Building serverless applications

with Amazon Aurora Serverless v2

Amazon Aurora is a MySQL and PostgreSQL-compatible relational database that combines the performance and availability of traditional enterprise databases with the simplicity and cost-effectiveness of open source databases. Amazon Aurora Serverless v2 is an on-demand, auto-scaling configuration for Amazon Aurora (MySQL-compatible and PostgreSQL-compatible editions), where the database will automatically scale capacity up or down based on your application's needs. It enables you to run your database in the cloud without managing any database instances. It's a simple, cost-effective option for infrequent, intermittent, or unpredictable workloads.

In this tutorial, you will learn how to create a serverless message processing application with Amazon Aurora Serverless v2 (PostgreSQL-compatible edition), Data API for Aurora Serverless v2, Amazon Lambda, and Amazon Simple Notification Service (SNS). The tutorial will provide step-by-step instructions to create an Aurora Serverless v2 database cluster, use Data API to connect it with an Amazon Lambda funtion that consumes messages from Amazon SNS, and stores the messages in Aurora Serverless v2.

About this Tutorial
Time 10-20 minutes      
Cost Less than $1
Use Case Databases
Products Amazon Aurora, Amazon SNS, AWS Lambda
Level 100
Last Updated October 17, 2024

Step 1: Create your Aurora serverless database

1.1 — Open a browser and navigate to Amazon RDS console. If you already have an AWS account, login to the console. Otherwise, create a new AWS account to get started.

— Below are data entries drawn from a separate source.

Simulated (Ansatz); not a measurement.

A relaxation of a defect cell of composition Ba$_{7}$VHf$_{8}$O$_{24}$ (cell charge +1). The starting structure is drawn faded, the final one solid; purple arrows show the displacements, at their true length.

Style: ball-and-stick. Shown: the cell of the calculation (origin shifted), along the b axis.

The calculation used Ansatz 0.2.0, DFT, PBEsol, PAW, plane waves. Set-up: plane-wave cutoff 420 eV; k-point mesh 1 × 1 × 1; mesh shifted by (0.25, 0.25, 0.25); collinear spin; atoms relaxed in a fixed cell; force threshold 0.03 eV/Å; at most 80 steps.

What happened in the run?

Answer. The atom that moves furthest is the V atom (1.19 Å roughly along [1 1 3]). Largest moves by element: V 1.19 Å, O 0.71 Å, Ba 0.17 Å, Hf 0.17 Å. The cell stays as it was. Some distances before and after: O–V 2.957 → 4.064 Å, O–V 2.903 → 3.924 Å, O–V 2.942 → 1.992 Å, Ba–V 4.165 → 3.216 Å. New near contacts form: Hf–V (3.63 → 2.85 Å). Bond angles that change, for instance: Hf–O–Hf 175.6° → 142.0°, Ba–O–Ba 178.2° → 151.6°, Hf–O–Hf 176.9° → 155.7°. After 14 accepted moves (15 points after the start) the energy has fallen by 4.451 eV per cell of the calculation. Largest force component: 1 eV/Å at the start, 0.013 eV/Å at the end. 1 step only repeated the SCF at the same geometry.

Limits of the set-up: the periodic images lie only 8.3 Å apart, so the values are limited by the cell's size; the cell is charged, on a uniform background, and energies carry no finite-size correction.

On the top right corner, select the region where you want to launch the Aurora DB cluster.

Already have an account? Log in to your account

Already have an account? Log in to your account

1.2 — Click on "Create database" in the Amazon Aurora window.

You'll find a "Create database" button on the RDS Dashboard page, and on the Databases page that lists your Aurora clusters and RDS instances.

The "Create database" workflow includes many options that you don't need to worry about for this tutorial. We'll only call out the options where you need to change the default setting or enter a specific value.

Database creation method

1.3 — Select "Standard create"

For this tutorial, we'll need to select some specific options. Thus, we choose "Standard create" to be able to pick from every available setting.

Engine options

1.4 — On Database engine, select "Aurora (PostgreSQL Compatible)".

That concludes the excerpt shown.